Maybe, good gifts are just that: good. It’s wise to teach our kids to chase after good things.

 

“You have to go college”

If there's a goal that college will help them accomplish like becoming a doctor, lawyer, professor, etc., then, for sure your young adult should go. But, if your child is aimless or their work aspirations don’t require it (e.g. they’d like to do a trade instead or become a homemaker), don’t tell them to go to college. In these cases, it would be a waste of their time and resources.

Consider how many young adults have gone through college only to end up in jobs that don’t necessitate that degree (art majors working as secretaries, business majors working construction, communications majors working for insurance) or to become homemakers burdened with debt. The pursuit of higher education in such cases gives the illusion of progress but results in accruing debt and wasting time during crucial years.

Instead, encourage your kids to grow in virtue and knowledge (it can be done without college or formal schooling, and sometimes even better). Teach them to fulfill their responsibilities, to love God, their family, and church, and to invest their time and money in something that’s truly meaningful for their lives now and well into the future.

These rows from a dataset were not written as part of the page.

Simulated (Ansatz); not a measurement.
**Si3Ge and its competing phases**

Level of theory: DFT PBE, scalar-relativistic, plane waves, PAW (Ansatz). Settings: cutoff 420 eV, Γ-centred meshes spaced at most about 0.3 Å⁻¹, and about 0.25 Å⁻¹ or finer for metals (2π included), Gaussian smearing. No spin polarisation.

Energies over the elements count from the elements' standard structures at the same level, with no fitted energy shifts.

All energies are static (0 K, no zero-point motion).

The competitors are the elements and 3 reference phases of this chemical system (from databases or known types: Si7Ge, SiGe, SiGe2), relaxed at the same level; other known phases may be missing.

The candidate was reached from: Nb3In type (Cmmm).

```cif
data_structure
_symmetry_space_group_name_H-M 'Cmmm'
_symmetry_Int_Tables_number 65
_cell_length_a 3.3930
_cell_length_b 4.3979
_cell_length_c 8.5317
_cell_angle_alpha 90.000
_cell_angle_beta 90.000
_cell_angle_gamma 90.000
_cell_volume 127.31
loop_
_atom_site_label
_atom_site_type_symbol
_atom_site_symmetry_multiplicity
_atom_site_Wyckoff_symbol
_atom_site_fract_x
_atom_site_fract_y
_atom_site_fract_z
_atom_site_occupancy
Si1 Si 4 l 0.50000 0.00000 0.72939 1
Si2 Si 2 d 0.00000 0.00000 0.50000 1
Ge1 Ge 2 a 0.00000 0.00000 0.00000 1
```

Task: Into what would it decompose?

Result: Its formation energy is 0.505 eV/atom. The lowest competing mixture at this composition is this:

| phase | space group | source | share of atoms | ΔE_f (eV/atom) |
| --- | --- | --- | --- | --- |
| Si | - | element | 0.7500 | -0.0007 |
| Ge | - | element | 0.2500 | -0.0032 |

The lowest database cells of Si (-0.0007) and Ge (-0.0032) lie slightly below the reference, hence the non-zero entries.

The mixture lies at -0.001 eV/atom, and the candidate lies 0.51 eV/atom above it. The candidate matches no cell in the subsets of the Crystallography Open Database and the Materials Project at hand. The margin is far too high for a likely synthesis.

Becoming a Christian isn’t only learning the new, sweet things of Jesus, but unlearning the old things of the world. Like our clothes, we need to daily put on his wisdom and put off the world’s stupidity. It’s crucial that we don’t just nod along to the popular beliefs of our day but, instead, drag every single one of our old, crusty ideas into the sanitizing light of God’s truth. If we do this right, the kids we’re guiding will be grateful that we didn’t leave them wallowing in the same old muck we grew up with.